1. AIM AND METHOD
As has been pointed out in the Introduction, the economic aim of every kind of socialism is to abolish unearned income, so-called surplus-value, sometimes termed rent and interest. To attain this end, nationalisation or socialisation of production with all its consequences is usually declared to be indispensable.
This claim of the dispossessed is supported by Karl Marx’s scientific investigation into the nature of capital which attempts to prove that surplus-value is an inseparable concomitant of private enterprise and private ownership of the means of production.
The present writer proposes to demonstrate that this Marxian doctrine is based on untenable premises which we must abandon in order to arrive at the truth. My conclusions are to the effect that capital must not be looked upon as a material commodity, but as a condition of the market, determined solely by demand and supply. The French socialist Proudhon, the opponent of Marx, gave the workers the proof of this more than 50 years ago.
Guided by this corrected theory of capital we shall learn that the removal of certain artificial obstacles due to private ownership of land and our irrational monetary system, will enable our present economic order to realise fully its fundamentally sound principle. The removal of these obstacles will allow the workers by their own labour and in a short time (ten to twenty years) so to alter the market conditions for capital that surplus-value will disappear completely and the means of production will lose their capitalistic character. Private ownership of the means of production will then present no advantage beyond that which the owner of a savings-box derives from its possession: the savings-box does not yield him surplus-value or interest, but he can gradually use up its contents.
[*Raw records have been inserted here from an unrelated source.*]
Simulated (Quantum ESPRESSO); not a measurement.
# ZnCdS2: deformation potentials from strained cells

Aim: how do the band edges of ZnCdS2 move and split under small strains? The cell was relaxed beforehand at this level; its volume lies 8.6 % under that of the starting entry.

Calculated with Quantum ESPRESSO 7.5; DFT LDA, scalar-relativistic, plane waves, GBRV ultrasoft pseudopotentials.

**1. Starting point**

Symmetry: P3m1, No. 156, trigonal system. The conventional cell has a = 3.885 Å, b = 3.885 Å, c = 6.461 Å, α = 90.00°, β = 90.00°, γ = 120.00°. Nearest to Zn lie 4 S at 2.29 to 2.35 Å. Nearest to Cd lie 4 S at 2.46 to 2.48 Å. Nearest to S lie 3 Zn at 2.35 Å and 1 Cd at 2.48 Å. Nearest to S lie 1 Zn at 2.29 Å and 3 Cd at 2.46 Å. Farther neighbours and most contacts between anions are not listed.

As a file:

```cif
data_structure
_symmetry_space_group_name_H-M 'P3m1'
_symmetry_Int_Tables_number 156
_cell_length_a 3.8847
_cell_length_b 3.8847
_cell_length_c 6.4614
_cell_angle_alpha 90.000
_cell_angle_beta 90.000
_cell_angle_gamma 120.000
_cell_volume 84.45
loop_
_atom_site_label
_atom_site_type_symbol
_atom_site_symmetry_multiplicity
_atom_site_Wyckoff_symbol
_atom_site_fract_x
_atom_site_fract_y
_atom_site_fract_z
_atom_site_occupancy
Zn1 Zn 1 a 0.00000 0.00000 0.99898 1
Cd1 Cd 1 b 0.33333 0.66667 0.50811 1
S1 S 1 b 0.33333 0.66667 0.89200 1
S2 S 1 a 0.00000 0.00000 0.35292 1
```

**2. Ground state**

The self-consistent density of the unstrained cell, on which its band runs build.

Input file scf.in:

The savings or other money then invested in means of production (house, ship, factory) will be returned to the owners in the shape of sums annually written off their value in proportion to their natural wear and tear or consumption. Simply by means of untrammelled hard work fructified by the powerful modern instruments of production, the great admired and dreaded tyrant capital will be reduced to the harmless role of a child's porcelain savings-box. The savings-box yields no surplus-value, and to get at the contents its owner must break it.
The first and second parts of this book, dealing with land, show how agriculture and the building and mining industries can be carried on without surplus-value, yet without communism. The later parts of the book, dealing with the new theory of capital, show how, without nationalising the remaining means of production, we can entirely eliminate surplus-value from our economic order and establish the right to the whole proceeds of labour.